Keyuan Petrochemicals Inc. and Former CFO Settle FCPA Books and Records Action with SEC for $1.025 million
On February 28, 2013, Keyuan Petrochemicals Inc., a China-based issuer with US-trading stock, and its former CFO, settled an enforcement action with the SEC for a total of $1.025 million. The SEC alleged numerous violations primarily related to a failure to disclose related party transactions, but also alleged the use of an off-balance sheet cash account to pay various expense including gifts to Chinese government officials, and a failure to properly record such transactions.
Judge Refuses to Find Personal Jurisdiction over Siemens Executive, in Conflict with SDNY Colleagues Ruling in Prior Week
On February 19, 2013, a federal judge granted the motion to dismiss filed by a Siemens executive, Herbert Steffen, on the grounds that the SEC's civil FCPA complaint had failed to adequately allege personal jurisdiction over him, because the allegations were "far too attenuated from the resulting harm to establish minimum contacts." A week earlier, a different judge on the same court had refused to dismiss charges against executives of Magyar Telekom on similar personal jurisdiction grounds.
On December 20, 2012, Eli Lilly & Co. settled an enforcement action filed the same day by the SEC for nearly $29.4 million. The SEC alleged that Lilly subsidiaries in Russia, Brazil, China and Poland made improper payments to government officials to obtain or retain business and that Lilly itself knew of the payments by the Russian subsidiary but did not act to stop the conduct for more than five years.

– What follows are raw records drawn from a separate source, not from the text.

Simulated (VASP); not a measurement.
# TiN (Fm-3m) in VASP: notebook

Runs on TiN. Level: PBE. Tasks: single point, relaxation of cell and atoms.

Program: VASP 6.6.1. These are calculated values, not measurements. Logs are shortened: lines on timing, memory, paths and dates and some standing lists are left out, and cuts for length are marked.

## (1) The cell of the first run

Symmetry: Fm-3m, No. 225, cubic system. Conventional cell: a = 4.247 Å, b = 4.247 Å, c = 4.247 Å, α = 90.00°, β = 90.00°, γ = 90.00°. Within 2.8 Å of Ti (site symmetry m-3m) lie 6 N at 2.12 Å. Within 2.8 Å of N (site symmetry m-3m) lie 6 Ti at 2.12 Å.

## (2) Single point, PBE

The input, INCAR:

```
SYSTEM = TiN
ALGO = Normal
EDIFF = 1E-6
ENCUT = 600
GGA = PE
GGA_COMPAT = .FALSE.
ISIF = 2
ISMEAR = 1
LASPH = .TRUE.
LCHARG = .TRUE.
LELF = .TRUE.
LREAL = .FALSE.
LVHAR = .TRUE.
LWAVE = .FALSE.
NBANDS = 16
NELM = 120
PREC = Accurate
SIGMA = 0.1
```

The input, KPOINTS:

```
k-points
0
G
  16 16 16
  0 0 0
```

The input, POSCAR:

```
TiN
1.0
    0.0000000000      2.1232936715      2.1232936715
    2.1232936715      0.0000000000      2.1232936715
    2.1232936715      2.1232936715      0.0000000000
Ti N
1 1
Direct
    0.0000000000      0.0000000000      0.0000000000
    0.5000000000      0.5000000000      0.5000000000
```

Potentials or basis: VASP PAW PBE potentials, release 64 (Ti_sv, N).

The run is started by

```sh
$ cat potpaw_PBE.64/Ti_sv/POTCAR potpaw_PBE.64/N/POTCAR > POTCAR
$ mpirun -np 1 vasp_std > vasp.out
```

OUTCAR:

On December 17, 2012, German insurance and asset management company Allianz SE settled an administrative proceeding brought by the SEC for more than $12.3 million. The SEC alleged that Allianz violated the internal controls and books and records provisions of the FCPA in connection with improper payments to government officials by its Indonesian subsidiary over a seven-year period.
On November 14, 2012, the US DOJ and SEC released A Resource Guide to the Foreign Corrupt Practices Act, almost a year to the day that Assistant Attorney General Lanny Breuer announced that the SEC and DOJ would prepare an FCPA Guidance document (click here and here for previous Buckley Sandler posts on this issue). Overall, the FCPA Guide is a helpful compilation of previously-issued guidance and litigation positions set forth by the DOJ and SEC, and a useful starting point for constructing, testing or revising an FCPA compliance program.
In Fall 2012 the US DOJ issued FCPA Opinion Release 12-02, regarding whether US adoption agencies could pay for and host foreign government officials visiting the US. The trip would involve the officials interviewing the adoption agencies staff and meeting with US families who had previously adopted children from the foreign country. Payment would be made directly to service providers, with no money, including per diems, given to the officials. The DOJ opined that under the circumstances, the trips were reasonable and bona fide expenditures directly related to the promotion, demonstration, or explanation of the adoption agencies products or services, and therefore permissible under the FCPA.
In Fall 2012, the former CFO of Digi International, Inc., Subramanian Krishnan, partially settled an SEC enforcement action stemming from the use of Divi funds to pay for unauthorized travel and entertainment expenses. The amount of any disgorgement, interest, and civil penalty is still to be determined.